Progressive brands have been
relatively quick to jump on this band wagon. Hundreds of brands have attracted
huge numbers of followers by tapping into the human desire to be a part of
something they care about.
Yet the interaction and
participation rates in most brand social programs are abysmal. Which means we
need to ask why there is such a drop-off in consumer excitement between the
moment they sign up and how they feel in ensuing weeks and months.
I think one of the big reasons is
that in most cases, it’s the brands themselves that are credited with the
commentary delivered in service of their businesses. People don’t want to talk
with brands, they want to connect with people.
Would you choose to try to have a
conversation with your tomato paste? Your PC? Your smart phone? Of course not.
Even if these items could speak with us, we probably wouldn’t be much
interested in what they have to say.
The appeal of social is rooted in
authenticity and personal experience. The idea that a real person is sharing
their thoughts and ideas with you. When a brand speaks, its authenticity and
motives are naturally suspect. For a half dozen reasons:
1. Brands aren’t people. They are business
entities with a single objective: maximizing profit. There is no personality or
complexity to such an objective. Only a single minded focus on delivering
revenue.
2. Brand speech is and feels vetted and
milquetoasted. Since most major brands are owned by multibillion dollar
multinational companies, the messages issued on their behalf must be carefully
constructed and scrutinized. The operating principle in such a process is to
offend no one, and ultimately therefore to say very little that is
controversial.
3. Brands have communication objectives.
Well, I suppose people do as well. But whereas most person to person speech is centered
around opinion and a quest for the truth, brand speech revolves around benefit
messaging and copy points. Not exactly a riveting read, at least in general.

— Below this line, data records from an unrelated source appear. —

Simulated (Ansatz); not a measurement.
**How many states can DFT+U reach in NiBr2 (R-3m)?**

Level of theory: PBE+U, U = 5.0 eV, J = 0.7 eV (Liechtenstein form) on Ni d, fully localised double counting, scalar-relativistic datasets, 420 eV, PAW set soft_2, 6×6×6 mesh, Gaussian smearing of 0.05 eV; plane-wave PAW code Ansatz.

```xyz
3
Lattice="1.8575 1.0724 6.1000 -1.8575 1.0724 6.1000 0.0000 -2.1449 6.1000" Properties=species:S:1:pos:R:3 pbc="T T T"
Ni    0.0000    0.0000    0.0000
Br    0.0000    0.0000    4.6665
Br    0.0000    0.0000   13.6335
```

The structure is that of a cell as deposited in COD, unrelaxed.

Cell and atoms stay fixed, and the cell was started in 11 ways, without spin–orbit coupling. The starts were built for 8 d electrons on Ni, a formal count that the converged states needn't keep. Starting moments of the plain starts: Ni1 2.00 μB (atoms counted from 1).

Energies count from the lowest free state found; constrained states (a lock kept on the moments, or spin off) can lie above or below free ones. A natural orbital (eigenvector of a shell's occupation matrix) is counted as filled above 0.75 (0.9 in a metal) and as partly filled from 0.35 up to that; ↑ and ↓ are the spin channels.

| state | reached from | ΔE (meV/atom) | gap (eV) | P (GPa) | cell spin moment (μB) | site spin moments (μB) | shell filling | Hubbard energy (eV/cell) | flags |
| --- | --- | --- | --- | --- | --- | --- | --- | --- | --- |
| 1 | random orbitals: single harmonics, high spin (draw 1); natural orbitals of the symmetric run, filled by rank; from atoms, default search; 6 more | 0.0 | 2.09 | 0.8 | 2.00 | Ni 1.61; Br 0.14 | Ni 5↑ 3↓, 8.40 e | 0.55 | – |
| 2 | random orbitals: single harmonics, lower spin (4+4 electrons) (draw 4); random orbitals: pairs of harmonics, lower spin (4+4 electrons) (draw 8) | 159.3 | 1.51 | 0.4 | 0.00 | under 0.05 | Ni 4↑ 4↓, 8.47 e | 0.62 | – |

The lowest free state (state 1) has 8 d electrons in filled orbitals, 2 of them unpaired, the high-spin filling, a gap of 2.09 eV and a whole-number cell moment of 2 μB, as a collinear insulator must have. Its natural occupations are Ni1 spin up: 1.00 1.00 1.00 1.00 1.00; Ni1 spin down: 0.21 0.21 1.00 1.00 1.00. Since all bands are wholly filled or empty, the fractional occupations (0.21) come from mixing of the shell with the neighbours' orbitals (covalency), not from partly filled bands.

4. Brand speech sounds corporate. Whether
written by PR agencies, ad agencies, or internal teams, the “sound” of brand
speech is generally hollow and formal. Like reading the collected works of
Enver Hoxha.
5. Brand speech is anything but candid.
When people write about brands, their comments are often laden with immediacy
and emotion. But because emotion is slippery territory for brands, most brand
social teams fob off emotional commentary with throwaway lines like “Please
know that we take your concerns very seriously.”
6. Brand speech is often disconnected from the
brand. When companies outsource brand speech, even the tenuous connection
between a brand’s “authenticity” and what is said in social venues is suspect.
Outsourcers are by their very nature very conservative exponents of a POV.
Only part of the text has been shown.